Park commissioner Gwen Giesbrecht questioned staff at Monday’s meeting on how the centres had fallen in to such disrepair to the point they need to be replaced. The average age of the city’s 27 community centres is 46.

Senior planner Leila Todd’s response: “I can only guess based on recent experience that limited funding is one component. Capital maintenance is quite expensive. These buildings, as we mentioned earlier, are decades old and my understanding is that any minor work kind of snowballs into much larger work and ends up being very expensive.”

Giesbrecht successfully added an amendment before the board passed the community centre renewal strategy: To have the City of Vancouver call on the provincial government for legislative changes that would allow funds raised through development cost levies and community amenity contributions to be used to build new centres.

“They simply need to be renewed, they need to keep pace with the increased density in those neighborhoods,” she said. “Looking at different ways to raise some extra funding toward that process and hopefully accelerate it, is a good consideration at this time.”

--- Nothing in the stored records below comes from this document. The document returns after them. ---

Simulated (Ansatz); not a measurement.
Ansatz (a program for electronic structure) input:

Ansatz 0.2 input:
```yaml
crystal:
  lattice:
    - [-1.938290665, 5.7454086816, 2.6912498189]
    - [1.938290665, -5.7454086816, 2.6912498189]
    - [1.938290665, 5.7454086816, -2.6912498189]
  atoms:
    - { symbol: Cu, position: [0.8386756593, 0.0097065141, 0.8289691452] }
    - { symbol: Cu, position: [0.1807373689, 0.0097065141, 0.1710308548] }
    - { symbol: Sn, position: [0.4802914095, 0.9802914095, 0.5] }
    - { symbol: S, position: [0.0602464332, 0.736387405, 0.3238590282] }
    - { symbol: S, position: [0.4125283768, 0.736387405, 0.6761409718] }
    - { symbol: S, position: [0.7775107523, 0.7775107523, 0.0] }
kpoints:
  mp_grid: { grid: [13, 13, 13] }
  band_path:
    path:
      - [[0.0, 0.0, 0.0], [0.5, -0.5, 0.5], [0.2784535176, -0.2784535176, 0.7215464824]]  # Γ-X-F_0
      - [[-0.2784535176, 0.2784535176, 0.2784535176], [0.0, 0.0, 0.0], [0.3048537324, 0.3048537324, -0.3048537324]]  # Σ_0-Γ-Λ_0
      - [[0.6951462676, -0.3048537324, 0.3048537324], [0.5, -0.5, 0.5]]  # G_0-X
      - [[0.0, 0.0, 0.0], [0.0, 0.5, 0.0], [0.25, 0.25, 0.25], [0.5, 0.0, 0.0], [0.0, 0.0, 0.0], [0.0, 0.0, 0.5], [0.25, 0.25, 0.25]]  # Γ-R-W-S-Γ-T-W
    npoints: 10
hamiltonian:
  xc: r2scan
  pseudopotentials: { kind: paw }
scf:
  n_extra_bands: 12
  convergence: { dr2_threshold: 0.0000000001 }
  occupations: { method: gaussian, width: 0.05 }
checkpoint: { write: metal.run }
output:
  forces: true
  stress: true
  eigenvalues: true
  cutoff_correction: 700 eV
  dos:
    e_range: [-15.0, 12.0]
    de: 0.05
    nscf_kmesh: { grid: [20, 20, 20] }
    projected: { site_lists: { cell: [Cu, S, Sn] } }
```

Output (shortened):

Park commissioner John Coupar questioned how Dunbar community centre ranked 11th on the list. He pointed out the centre was built in 1956.

Based on staff’s estimation that it would take 30 years to replace all 11 centres, Coupar wondered whether the Dunbar centre would still be standing when it was its turn for replacement.

“That concerns me deeply,” he said, noting Kerrisdale community centre was also built in the 1950s and ranked eighth on the list. “I feel like age should have been more heavily weighted in this criteria.”